That means that \(f\) has a convergent subnet.
Step 3:
Let us suppose that each net has a convergent subnet.
Step 4:
We are going to see that for each collection of some closed subsets of \(T\) for which each finite intersection of members is not empty, the intersection of the collection is not empty.
Let \(\{C_j \vert j \in J\}\) be any such collection.
Let us augment it with all the finite intersections of members, with the result \(\{C_{j'} \vert j' \in J'\}\).
\(\{C_{j'} \vert j' \in J'\}\) is a collection of some closed subsets of \(T\) for which each finite intersection of members is not empty, because each added member is closed, as a finite intersection of closed subsets, and each finite intersection of members is a finite intersection of original members.
Let \(\{C_{j'} \vert j' \in J'\}\) have the relation (a partial ordering) such that \(C_{j'} \le C_{l'}\) if and only if \(C_{l'} \subseteq C_{j'}\).

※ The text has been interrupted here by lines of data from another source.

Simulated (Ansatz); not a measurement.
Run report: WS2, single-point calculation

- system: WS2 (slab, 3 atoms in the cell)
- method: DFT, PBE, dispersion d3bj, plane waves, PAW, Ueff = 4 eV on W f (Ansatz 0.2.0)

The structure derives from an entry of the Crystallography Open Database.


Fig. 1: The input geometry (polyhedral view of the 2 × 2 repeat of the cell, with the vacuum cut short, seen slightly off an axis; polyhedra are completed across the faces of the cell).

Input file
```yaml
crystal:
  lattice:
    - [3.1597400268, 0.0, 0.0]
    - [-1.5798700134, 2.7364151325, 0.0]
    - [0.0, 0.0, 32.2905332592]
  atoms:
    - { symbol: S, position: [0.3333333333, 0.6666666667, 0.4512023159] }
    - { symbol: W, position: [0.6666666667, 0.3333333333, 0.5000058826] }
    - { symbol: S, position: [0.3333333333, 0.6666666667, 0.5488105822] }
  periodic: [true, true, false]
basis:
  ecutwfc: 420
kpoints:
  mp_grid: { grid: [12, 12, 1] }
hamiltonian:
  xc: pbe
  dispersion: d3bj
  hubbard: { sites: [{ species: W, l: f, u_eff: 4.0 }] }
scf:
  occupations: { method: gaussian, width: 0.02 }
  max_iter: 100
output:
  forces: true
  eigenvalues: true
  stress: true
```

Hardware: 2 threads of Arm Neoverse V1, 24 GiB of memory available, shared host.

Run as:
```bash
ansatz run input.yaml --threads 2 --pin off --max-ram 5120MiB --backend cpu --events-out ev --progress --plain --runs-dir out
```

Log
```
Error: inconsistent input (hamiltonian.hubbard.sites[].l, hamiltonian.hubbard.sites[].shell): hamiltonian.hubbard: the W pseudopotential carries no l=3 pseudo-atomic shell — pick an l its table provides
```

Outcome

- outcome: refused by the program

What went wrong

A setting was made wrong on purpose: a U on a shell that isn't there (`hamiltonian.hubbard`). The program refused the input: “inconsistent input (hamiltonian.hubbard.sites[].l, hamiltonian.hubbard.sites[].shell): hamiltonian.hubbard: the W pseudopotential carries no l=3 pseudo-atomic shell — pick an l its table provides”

\(\{C_{j'} \vert j' \in J'\}\) with the relation is a directed set, because 1) \(C_{j'} \leq C_{j'}\) for each \(C_{j'} \in \{C_{j'} \vert j' \in J'\}\): \(C_{j'} \subseteq C_{j'}\); 2) if \(C_{j'} \leq C_{l'}\) and \(C_{l'} \leq C_{m'}\), \(C_{j'} \leq C_{m'}\): \(C_{m'} \subseteq C_{l'} \subseteq C_{j'}\); 3) for each pair, \(C_{j'}, C_{l'} \in \{C_{j'} \vert j' \in J'\}\), there is a \(C_{m'} \in \{C_{j'} \vert j' \in J'\}\) such that \(C_{j'} \leq C_{m'}\) and \(C_{l'} \leq C_{m'}\): \(C_{m'} := C_{j'} \cap C_{l'} \in \{C_{j'} \vert j' \in J'\}\) and \(C_{m'} \subseteq C_{j'}, C_{l'}\).
Let us define a net with the directed index set into \(T\), \(f: \{C_{j'} \vert j' \in J'\} \to T\), that maps \(C_{j'}\) to a \(c_{j'} \in C_{j'}\), by the axiom of choice: \(C_{j'}\) is not empty, because it is a finite intersection of members of \(\{C_{j'} \vert j' \in J'\}\).
By the supposition, there is a convergent subnet, \(f \circ g: D \to T\), where \(g: D \to \{C_{j'} \vert j' \in J'\}\) is a final map.
Let \(t\) be a convergence of \(f \circ g\).
Let \(C_{j'} \in \{C_{j'} \vert j' \in J'\}\) be any.
There is a \(d \in D\) such that for each \(d' \in D\) such that \(d \le d'\), \(C_{j'} \le g (d')\), because \(g\) is final, which equals that \(g (d') \subseteq C_{j'}\).
\(f \circ g (d') \in g (d') \subseteq C_{j'}\), so, \(f \circ g\) is eventually in \(C_{j'}\).
\(t \in \overline{C_{j'}} = C_{j'}\), by the proposition that for any net with directed index set eventually in any subset of any topological space that converges on the space, the convergence is on the closure of the subset.
That implies that \(t \in \cap \{C_{j'} \vert j' \in J'\}\), which implies that \(\cap \{C_{j'} \vert j' \in J'\} \neq \emptyset\).
Step 5:
So, \(T\) is compact, by the proposition that any topological space is compact if and only if for its every collection of closed subsets for which the intersection of any finite members is not empty, the intersection of the collection is not empty.